The Spanish Colonial home is well-preserved. Tours run every day starting at 9am and cost around $18 per adult. The tour itself takes about 20 minutes, but you are welcome to stay and wander the grounds for as long as you like.
The cats are a big part of the draw. About 60 polydactyl (six-toed) cats live on the property, descended from a cat Hemingway owned. They have names, they are everywhere, and they are completely comfortable with visitors. The guides know all of them.

Worth noting: The cats sleep on the antique furniture, which drives certain museum purists crazy. Most visitors find it charming.

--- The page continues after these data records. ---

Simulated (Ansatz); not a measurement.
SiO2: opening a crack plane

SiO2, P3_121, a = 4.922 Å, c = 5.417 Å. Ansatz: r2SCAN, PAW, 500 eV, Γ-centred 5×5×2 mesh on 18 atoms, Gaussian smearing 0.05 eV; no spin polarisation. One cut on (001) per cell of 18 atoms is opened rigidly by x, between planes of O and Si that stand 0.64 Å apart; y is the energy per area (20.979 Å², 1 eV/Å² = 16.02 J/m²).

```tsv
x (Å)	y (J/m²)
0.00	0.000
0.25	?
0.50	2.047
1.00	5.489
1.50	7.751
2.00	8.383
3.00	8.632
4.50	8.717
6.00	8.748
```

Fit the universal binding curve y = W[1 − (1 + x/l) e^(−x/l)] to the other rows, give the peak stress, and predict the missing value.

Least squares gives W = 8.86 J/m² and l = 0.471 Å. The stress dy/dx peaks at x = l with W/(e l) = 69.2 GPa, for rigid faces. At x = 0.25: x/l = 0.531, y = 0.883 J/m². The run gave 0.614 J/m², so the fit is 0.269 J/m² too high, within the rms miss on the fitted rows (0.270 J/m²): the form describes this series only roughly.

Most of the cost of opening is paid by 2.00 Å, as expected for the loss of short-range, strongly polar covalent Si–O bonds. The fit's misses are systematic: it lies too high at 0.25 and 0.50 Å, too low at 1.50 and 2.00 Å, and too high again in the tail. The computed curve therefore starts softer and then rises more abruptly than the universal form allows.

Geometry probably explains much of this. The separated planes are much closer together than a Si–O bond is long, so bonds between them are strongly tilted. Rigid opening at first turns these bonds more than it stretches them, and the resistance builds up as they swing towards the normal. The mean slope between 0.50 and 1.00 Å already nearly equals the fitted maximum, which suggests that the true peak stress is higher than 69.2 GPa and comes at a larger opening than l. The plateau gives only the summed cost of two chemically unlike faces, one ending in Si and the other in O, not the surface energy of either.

3. Climb the Key West Lighthouse
The Key West Lighthouse at 938 Whitehead Street (right across from the Hemingway House) is one of the oldest lighthouses in Florida. It was built in 1848 after a storm destroyed the original.
Climbing the 88 steps to the top gives you a panoramic view of the island that is hard to get any other way. You can see the historic district, the harbor, the ocean on both sides, and on clear days, the reef line offshore.
Admission is around $12 and includes the small keeper’s cottage museum at the base. It takes about an hour. The combination ticket with the Hemingway House saves you a few dollars if you plan to do both, which you should since they are literally across the street from each other.

4. See the Southernmost Point Buoy
The Southernmost Point buoy at the corner of South and Whitehead Streets marks the southernmost point in the continental United States. It is 90 miles from Cuba. The buoy itself is a large painted concrete marker that has become one of the most photographed spots in Key West.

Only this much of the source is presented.